If a ship could talk, what would it say—especially if it had been to war? In Tales from a Tin Can, author Michael Olson resuscitates the battle memories of a U.S. destroyer, which witnessed war against Japan from the infamous bombardment of Pearl Harbor to the day of surrender aboard the USS Missouri. Remembered [End Page 371] as “the ship that would not be sunk,” the USS Dale (DD-353) saw its entire crew survive four years of enemy fire in the Pacific theater (4). To tell its Tales, Olson foregrounds first-hand interviews with veteran sailors some sixty years after the Dale’s decommissioning.
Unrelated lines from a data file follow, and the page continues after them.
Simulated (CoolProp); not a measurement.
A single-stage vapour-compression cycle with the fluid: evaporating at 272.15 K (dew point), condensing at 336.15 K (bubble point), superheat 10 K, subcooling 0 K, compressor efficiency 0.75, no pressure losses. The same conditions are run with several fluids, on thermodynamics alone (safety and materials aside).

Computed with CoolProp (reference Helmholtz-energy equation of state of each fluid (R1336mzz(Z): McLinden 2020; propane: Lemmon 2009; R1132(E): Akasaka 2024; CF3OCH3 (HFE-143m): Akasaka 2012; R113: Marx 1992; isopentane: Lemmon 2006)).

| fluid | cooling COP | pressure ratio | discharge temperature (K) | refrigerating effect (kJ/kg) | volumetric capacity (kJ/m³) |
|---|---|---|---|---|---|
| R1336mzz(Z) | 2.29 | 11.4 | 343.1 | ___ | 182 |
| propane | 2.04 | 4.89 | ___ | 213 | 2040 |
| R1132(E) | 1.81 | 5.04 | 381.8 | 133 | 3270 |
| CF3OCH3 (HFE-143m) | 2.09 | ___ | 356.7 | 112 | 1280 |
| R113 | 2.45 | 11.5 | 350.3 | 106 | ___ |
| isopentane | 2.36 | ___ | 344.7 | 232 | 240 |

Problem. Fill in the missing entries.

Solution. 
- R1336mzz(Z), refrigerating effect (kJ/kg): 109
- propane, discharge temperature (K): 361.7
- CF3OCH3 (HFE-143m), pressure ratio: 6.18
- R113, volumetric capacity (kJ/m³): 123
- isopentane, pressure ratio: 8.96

Starting with his father (Robert “Pat” Olson), Olson’s work is the product of over 100 h of interviews with over 44 former crewmen. Collected at annual meetings, when veterans “thrown into the melting pot of a reunion . . . would let go and tell stories,” the Tales effectively comprise a collective memoir of one world-class Farragut destroyer (12). A cutting edge ship in its time, it was called a “tin can” like other Farraguts because of its small size and thin hull plating. As Olson explains, “the USS Dale had a story to be told,” and in the company of fellow shipmates, her “tin can sailors” were finally willing to tell it (10). From official duties to everyday banalities, the veterans’ narratives offer a window onto the inner workings of a destroyer ship that ultimately earned twelve battle stars in World War II.

Olson organizes the book chronologically, dividing it into five major sections from 1941 to 1945, for each year of the war. While the first section, “1941,” starts as late as November, it offers the most detailed account of the ship’s life, attesting to the grip that Pearl Harbor continues to hold on U.S. public and veteran memory. It begins with particulars from the month before the Japanese attack, and next offers a sequence of virtual minute-by-minute descriptions of the fateful day of December 7. Short one- to two-paragraph snippets of individual, first-hand recollections depict the more memorable moments of the Japanese raid from the water. The effect of such brief blocks of interviews creates the feeling of an action film, wherein a reel of voices conveys a montage of vivid imagery. Ensuing sections/years follow the Dale in campaigns from the South Pacific, Midway, the Aleutian Islands, and Iwo Jima.

In addition to oral histories, Olson builds the Tales on a broad assortment of other primary sources, from official “Action Reports” to government warnings, Navy photographs, and personal memorabilia. He also quotes generously from diaries ranging from private journals (acquired from some of his interviewees) to official naval documents (including the USS Dale War Diary). In presenting the various data, Olson employs a unique convention that further conveys a sense of documentary footage. Quoted passages are bound together by authoritative commentary that follow one of two distinct literary forms: omniscient narratives, which are found predominantly at the beginning and end of each chapter, and first-person observations, which are inserted generously under the heading of “Author’s Notes.” [End Page 372]

The former, more authoritative commentary intimates the form and function of a conventional textbook. Written entirely in the third-person, it frames the veterans’ memories within a broader historical backdrop, transporting the reader to issues of international diplomacy, military planning, and statesmanship. Meanwhile, the latter, more personable “Author’s Notes” routinely punctuate the interviews either as pithy side remarks within interview transcriptions or as longer, separate paragraphs intended to complement the veterans’ stories. Ostensibly serving as helpful asides, the comments proffer insights, details, and even factual corrections that amend occasional inaccuracies in the sailors’ narratives. Occasional citations reveal that much of Olson’s notes are drawn from similarly “personable” sources such as civilian or club Web sites and veterans’ blogs.